Ever heard tell of the grand Prospect Hotel, that once stood proudly on the hill above the North Ferry terminal? Stella Lagudis, general manager of the Shelter Island Heights Property Owners Association, said while attempting to bury some overhead power lines that supply the Heights wastewater treatment plant in 2018, they found the hotel’s foundation.

It was still intact after the fire that destroyed the building in 1942 and apparently had been buried instead of demolished. They decided to move the lines to another spot.

Reed Karen is a town building inspector, so when someone on Shelter Island wants to dig a big hole for a foundation or pool, he’s likely to know about it. He’s less likely to know whether the digging has unearthed any Island history because a homeowner with a building project is not always eager to dig up the past.

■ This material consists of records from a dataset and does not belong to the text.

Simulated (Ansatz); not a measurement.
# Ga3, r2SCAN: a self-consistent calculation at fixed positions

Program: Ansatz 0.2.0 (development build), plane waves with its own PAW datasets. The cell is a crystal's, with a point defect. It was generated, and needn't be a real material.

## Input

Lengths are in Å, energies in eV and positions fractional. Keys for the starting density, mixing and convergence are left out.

As a kid, he had his own brush with fraught archaeology. He learned that very old human remains had been found in the basement of his family’s home about a decade before they moved in.

“Our house was next door to a house that was known to be part of the underground railroad,” Reed said. “When the previous owners were doing a renovation in the early 60s, they opened up a wall in the basement and found a secret compartment with a skeleton inside. They think it may have been someone who had died on the way to Canada. And no, my family did not consider doing any renovations down there.”

In October 2003, Shelter Island Police Officer Walter Richards found human bones while digging the foundation for a barn near his house. He suspected the bones were human and reported his find. It turned out the skeletons of at least five individuals were in the earth on his property.

They were later identified as the remains of Native Americans, probably Manhanset people. Officials estimated the bones were several hundred years old at least, and possibly much older — an event that reminded everybody that Nathanael Sylvester was another person who came to Shelter Island from somewhere else, fell in love with the place and decided to move here.

I’m grateful to the people who dug in their yards, found some history, and shared it. And if we find something interesting down there, Mabel and I will let you know.